By Samuel Licón Kligman
As a child, I was always fascinated by my father’s stories about his upbringing in the Deep South during the 1950s and 1960s. The stories that always grabbed my attention were the ones in which my father would recount seeing stores, water fountains, and restaurants with signs that read “Whites Only.”
This blatant racism always astounded me for it just seemed so immoral and plainly wrong. But, like millions of American youth across this country, I was fed the Kool-Aid and believed that racism in the United States ended with Dr. Martin Luther King Jr.
I was wrong, and that is why I decided to protest.
As a member of the Latino community in a city that is over 80% Latino, I have never had to deal with discrimination on the basis of race in my life. Plainly, I believed that racism was a thing of the past because I never experienced it. But as I grew older, I began to see things differently and I realized that I was privileged because I never had to worry about being rejected from a job, labeled as an “affirmative action kid,” or murdered by a police officer just because of the color of my skin.
However, I struggled to find my voice in the Black Lives Matter movement until I saw the murder, and the reactions to such murder, of George Floyd.
When I watched the video of George Floyd’s asphyxiation, I felt like a little child again because it was so blatantly evil what Officer Derek Chauvin did. But what made me even more enraged was the fact that three officers cowardly watched Floyd slowly die without doing anything. While the violence itself is a disgrace to the human condition, the indifference these officers exhibited was far worse for it allowed the hate crime to occur.
However, this indifference toward the matter of race is not just exhibited by those officers but is found all too often among the youth of this nation who mistakenly think racism is cured.
One of my best friends messaged me the night the protests started and asked, “Isn’t it horrible how these people are attacking the police?”. When I read this, I was infuriated. I was infuriated because a person who had never experienced racism in their life was criticizing people who are systematically oppressed for attacking their oppressors.
While I do not support violence, I cannot understand, nor do I pretend to understand, the daily subjugation Blacks in this country feel. And when another friend I was conversing with refused to say that Black lives matter, I knew I had to do something. That’s when I decided to organize the El Paso March for Criminal Justice Reform on June 12.

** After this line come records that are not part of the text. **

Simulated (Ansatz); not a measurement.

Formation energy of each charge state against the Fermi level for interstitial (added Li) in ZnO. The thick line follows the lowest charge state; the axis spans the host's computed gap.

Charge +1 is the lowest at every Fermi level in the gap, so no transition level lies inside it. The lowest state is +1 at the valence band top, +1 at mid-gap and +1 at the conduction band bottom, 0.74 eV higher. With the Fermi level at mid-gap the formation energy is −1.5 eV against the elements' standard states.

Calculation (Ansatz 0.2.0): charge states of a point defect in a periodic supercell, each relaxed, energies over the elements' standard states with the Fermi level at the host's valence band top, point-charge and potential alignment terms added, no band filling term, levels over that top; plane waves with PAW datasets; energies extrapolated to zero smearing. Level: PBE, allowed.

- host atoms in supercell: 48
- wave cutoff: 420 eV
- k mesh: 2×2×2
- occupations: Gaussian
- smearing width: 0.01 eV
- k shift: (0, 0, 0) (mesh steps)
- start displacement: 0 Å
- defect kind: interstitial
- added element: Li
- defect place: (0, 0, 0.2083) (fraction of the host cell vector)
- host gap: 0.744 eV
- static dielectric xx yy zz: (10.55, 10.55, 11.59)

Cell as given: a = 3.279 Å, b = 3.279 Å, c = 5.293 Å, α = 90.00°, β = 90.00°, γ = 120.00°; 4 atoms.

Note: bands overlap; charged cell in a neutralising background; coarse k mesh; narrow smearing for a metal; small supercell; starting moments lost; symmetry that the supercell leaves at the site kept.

When organizing the rally, I intentionally made the platform behind the rally broad because as a person of privilege it is not my place to say what exact reforms are needed for the Black community.
The purpose of my rally was to engage the youth of El Paso in the fight to end police brutality and end racial subjugation. Furthermore, I wanted to use the platform of the rally to enact concrete change. Thus, I had a voter registration booth at the rally. I firmly believe that this change is achieved when concerned citizens, especially youth who feel disenfranchised by a system they see as broken, vote for candidates that will fight for progress, and in this case, progress towards ending racial subjugation in the United States.
That is why I also had elected officials and political candidates come to my rally so that not only could they use that platform to encourage people to continue in this fight to end police brutality, but also so that these disenfranchised youth could ask these officials what they have done to fix a broken system.
During the rally, when I marched with approximately 70 fellow El Pasoans to the El Paso police headquarters, I was encouraged by the young passionate faces yearning for universal equality. And while that may have encouraged me, what hurt me the most was the dehumanization I saw on the stern faces and unmoved bodies of the police officers protecting the headquarters when we invited them to take a knee with us in honor of the victims of police brutality.
This is not a game. There are no sidelines. In this country, we are not seeing the reappearance of systemic racism, we are seeing it being amplified. Thus, if you truly believe in morality and in Dr. King’s dream, then you must do everything you can to fight for what is right.
Fight because Black Lives Matter. Period.
Samuel Licón Kligman is a junior at Coronado High School.